Edward George Dyson was born on 4 March 1865 at Morrison, near the Ballarat goldfields, the son of a miner, George Arthur Dyson, and his wife Jane (ne Mayall). The increasingly large Dyson family followed George Dysons varied employments through different parts of regional Victoria, and the schooling of Edward known within the family as Ted was haphazard. Dyson left school at the age of twelve to work with his father as a travelling salesman, and in his teenage years played a significant role in supporting the family, which included two brothers, Ambrose and Will, who were talented artists. In the early 1880s the family settled in South Melbourne, where Edward Dyson went to work at an uncle’s factory.

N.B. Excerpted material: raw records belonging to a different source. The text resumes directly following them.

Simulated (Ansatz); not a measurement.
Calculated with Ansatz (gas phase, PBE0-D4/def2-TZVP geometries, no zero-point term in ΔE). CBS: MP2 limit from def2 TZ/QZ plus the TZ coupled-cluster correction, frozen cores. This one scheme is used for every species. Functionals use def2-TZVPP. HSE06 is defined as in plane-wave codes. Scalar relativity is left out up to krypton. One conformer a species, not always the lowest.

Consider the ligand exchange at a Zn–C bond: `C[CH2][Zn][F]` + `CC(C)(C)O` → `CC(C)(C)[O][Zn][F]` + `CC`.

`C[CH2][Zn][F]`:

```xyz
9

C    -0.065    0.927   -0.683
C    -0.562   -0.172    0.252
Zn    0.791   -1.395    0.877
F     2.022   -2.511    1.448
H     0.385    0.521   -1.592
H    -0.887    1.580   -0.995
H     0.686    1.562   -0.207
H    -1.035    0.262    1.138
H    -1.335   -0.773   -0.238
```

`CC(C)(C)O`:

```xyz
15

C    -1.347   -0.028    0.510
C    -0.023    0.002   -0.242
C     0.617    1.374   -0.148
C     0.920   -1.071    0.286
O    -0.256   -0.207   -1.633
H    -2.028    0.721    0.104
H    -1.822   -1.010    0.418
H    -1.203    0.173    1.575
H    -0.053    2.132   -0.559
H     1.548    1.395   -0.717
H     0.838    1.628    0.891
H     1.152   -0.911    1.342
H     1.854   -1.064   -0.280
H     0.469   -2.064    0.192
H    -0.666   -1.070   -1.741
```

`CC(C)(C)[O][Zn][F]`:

From the mid-1880s, Dyson began to submit stories and occasional pieces to the Melbourne press, and later to the increasingly influential Sydney newspaper The Bulletin, where he found early success when his story The Golden Shanty appeared as the main piece in the 1889 Christmas issue. Dyson sympathised with the nationalist and labour-oriented politics of the Bulletin, and in 1890 founded his own similar journal, the Bull-Ant, which attempted to emulate the success of the Sydney publication. After this journal folded in 1892, Dyson continued to make regular contributions to the Bulletin and other newspapers, earning a comfortable living through the 1890s as a freelance writer.

Dysons first collection of poetry, Rhymes from the Mines and Other Lines, was published in 1896 by Angus and Robertson. Most of the poems had previously appeared in the Bulletin, and were generally verse narratives in the bush ballad style extremely popular at the time. Many of Dysons ballads were set in mining and rural districts, similar to the places where he had grown up, and they typically focussed on the experiences of prospectors and other bush workers. Similar settings and themes informed Dysons copious output of short stories, and later his novels, the most famous of which was the goldfields saga In the Roaring Fifties (1906).

Dyson kept up a regular literary output for much of his life, and continued to contribute poems and stories to the Bulletin until the mid-1920s. A second poetry collection Hello, Soldier!: Khaki Verse was published in 1919, and seems to have been a belated attempt to capitalise on the wartime popularity of vernacular digger verse, of which the best known exponent was C. J. Dennis . Dyson contracted encephalitis in 1919, leaving him in a debilitated state during his later years. He died at his home in the Melbourne suburb of Elwood on 22 August 1931. Although a highly successful writer in his day, Dyson has since been overshadowed by contemporaries like Henry Lawson and A. B. Paterson, and also by the achievements of his brother Will Dyson, one of the leading political cartoonists of the early twentieth century.